What kind of diligence are they doing per investment?

They're not. They're giving growth-stage companies term sheets essentially after an initial meeting and maybe a unit economics calculation. They may seem crazy, but what they're actually doing is creating an index fund of sorts of growth-stage businesses. Everyone agrees growth is one of the most attractive spaces to be in right now, so rather than try to pick winners and losers they're trying to get a diversified piece of the whole market. We can argue about whether this strategy will work, but it is interesting to watch.

 

As other mentioned, they don't do proper DD (how could they with their lean team at this pace), this is not real "growth investing" in a traditional sense but rather building an index of all the up an coming names. Some will be flops, some will end up big. Reminds me of the early days of the Vision Fund, but on steroids.

I am doing growth at one of the large PE platforms and we consistenly lose out to Tiger, Coatue and the likes as we still do the traditional DD, like to dig deep and do a couple of weeks of detailed work while they just have the MP, take it at face value and throw a ridiculous term sheet at the owners (often also pre-MP) and then sign at a valuation that a rationale PE-type investor will not underwrite. 

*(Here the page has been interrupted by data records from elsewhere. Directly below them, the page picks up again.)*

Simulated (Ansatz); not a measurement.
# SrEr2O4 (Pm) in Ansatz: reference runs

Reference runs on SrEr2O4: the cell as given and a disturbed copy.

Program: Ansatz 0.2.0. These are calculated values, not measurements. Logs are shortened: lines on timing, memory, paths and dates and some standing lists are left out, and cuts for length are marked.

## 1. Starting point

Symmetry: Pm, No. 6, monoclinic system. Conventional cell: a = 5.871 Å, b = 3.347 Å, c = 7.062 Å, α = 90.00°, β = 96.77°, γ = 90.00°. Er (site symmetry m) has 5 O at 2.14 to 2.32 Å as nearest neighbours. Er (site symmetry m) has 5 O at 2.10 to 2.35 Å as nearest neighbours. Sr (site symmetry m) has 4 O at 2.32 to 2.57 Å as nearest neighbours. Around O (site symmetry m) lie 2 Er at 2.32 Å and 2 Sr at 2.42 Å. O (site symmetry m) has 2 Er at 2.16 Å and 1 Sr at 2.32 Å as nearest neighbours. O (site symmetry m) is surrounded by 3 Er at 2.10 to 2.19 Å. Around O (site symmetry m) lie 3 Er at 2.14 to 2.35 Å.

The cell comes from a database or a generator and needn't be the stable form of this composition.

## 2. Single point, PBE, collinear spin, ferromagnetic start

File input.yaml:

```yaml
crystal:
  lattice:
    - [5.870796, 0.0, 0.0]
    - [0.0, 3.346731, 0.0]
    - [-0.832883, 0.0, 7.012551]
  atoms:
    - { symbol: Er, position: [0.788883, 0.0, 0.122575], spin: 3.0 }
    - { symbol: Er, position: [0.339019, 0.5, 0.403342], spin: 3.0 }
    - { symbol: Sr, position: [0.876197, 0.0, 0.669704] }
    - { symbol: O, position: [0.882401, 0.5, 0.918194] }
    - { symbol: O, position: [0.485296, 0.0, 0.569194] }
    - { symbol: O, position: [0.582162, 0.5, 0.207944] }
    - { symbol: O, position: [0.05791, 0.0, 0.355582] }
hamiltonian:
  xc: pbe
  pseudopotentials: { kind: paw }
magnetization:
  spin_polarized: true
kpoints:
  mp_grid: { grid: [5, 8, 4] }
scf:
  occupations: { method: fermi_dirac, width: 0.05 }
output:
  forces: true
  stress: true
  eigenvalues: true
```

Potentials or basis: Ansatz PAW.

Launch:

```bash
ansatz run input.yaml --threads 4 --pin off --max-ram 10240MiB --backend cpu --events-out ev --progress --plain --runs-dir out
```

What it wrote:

Frustrating to say the least, but let's see how this plays out for them. If you want to win against those guys these days you really need a proper relationship with the founders, owners or decision makers so that they want you for your value-add and specific expertise, otherwise it is tough to win. I know founders with Tiger-type shops in the share reg and they mention that they are completely hands-off as investors.

 

What's most interesting is the LP perspective - seems like they don't care if returns are getting compressed as long as capital goes out the door.  Anecdotally, have heard LPs say the same thing about LBO PE (although I can't imagine this level of napkin diligence for a control investor / mature business). 

Begs the question, what happens if these returns converge with LBO PE or public equity?